Minimum Spanning Tree with Weighted Graphs

Suppose we want to install a cable television line that connects six towns in the mythical country of Magnaguena. Five links will connect the six cities, but which five links should they be? The cost of connecting each pair of cities varies, so we must pick the route carefully to minimize the overall cost.

Minimum spanning tree

The algorithm is carried out in the while loop, which terminates when all vertices are in the tree. Within this loop the following activities take place:

1. The current vertex (Row) is placed in the tree.

2. The edges adjacent to this vertex are placed in the priority queue (if appropriate).

3. The edge with the minimum weight is removed from the priority queue. The destination vertex of this edge becomes the current vertex (Row).

Let’s look at these steps in more detail. In step 1, the row is placed in the tree by marking its isInTree field.

In step 2, the edges adjacent to this vertex are considered for insertion in the priority queue. The edges are examined by scanning across the row in the adjacency matrix. An edge is placed in the queue unless one of these conditions is true:

• The source and destination vertices are the same.

• The destination vertex is in the tree.

• There is no edge to this destination.

If none of these conditions are true, the putInPQ() method is called to put the edge in the priority queue. Actually, this routine doesn’t always put the edge in the queue either, as we’ll see in a moment.

In step 3, the edge with the minimum weight is removed from the priority queue. This edge and its destination vertex are added to the tree, and the source vertex (row) and destination vertex are displayed.
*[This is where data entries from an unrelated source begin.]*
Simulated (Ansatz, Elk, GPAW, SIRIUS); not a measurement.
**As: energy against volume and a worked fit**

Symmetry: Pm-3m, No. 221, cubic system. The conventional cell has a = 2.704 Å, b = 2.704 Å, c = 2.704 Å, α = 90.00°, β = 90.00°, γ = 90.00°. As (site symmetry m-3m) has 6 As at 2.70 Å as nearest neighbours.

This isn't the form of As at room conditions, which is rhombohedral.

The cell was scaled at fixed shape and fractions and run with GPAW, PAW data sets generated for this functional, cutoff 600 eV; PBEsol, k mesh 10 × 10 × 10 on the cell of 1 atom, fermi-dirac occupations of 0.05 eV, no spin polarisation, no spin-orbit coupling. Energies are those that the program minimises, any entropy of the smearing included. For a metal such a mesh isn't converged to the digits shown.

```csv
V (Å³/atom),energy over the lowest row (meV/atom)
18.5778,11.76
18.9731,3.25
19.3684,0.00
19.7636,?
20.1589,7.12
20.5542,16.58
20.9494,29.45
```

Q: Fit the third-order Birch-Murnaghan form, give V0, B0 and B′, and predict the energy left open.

At the end of mstw(), the vertices are removed from the tree by resetting their isInTree variables. That isn’t strictly necessary in this program because only one tree is created from the data. However, it’s good housekeeping to restore the data to its original form when you finish with it.

As we noted, the priority queue should contain only one edge with a given destination vertex. The putInPQ() method makes sure this is true. It calls the findByDestination() method of the PriorityQ class, which has been doctored to find the edge with a specified destination vertex. If there is no such vertex, and findByDestination() therefore returns –1, then putInPQ() simply inserts the edge into the priority queue. However, if such an edge does exist, putInPQ() checks to see whether the existing edge or the new proposed edge has the lower weight. If it’s the old edge, no change is necessary. If the new one has a lower weight, the old edge is removed from the queue and the new one is installed.

//****************************************************************

//* Copyright (c) 2015. All Rights Reserved.

//****************************************************************

package com.ds.weightedgraph;

public class Edge {

    public int srcVert; // index of a vertex starting edge

    public int destVert; // index of a vertex ending edge

    public int distance; // distance from src to dest

    public Edge(final int sv, final int dv, final int d) // constructor

    {

        this.srcVert = sv;

        this.destVert = dv;

        this.distance = d;

    }

}

//****************************************************************

//* Copyright (c) 2015. All Rights Reserved.

//****************************************************************

package com.ds.weightedgraph;

public class Vertex {

    public char label; // label (e.g. ‘A’)

    public boolean isInTree;

    public Vertex(final char lab) // constructor

    {

        this.label = lab;

        this.isInTree = false;

    }

}

//****************************************************************

//* Copyright (c) 2015. All Rights Reserved.

//****************************************************************

package com.ds.weightedgraph;

public class PriorityQ {

    // array in sorted order, from max at 0 to min at size-1

    private final int SIZE = 20;

    private Edge[] queArray;

    private int size;

    public PriorityQ() // constructor

    {

        this.queArray = new Edge[this.SIZE];

        this.size = 0;

    }

    public void insert(final Edge item) // insert item in sorted order

    {

        int j;

        for (j = 0; j < this.size; j++)

            // find place to insert

            if (item.distance >= this.queArray[j].distance)

                break;

        for (int k = this.size - 1; k >= j; k--)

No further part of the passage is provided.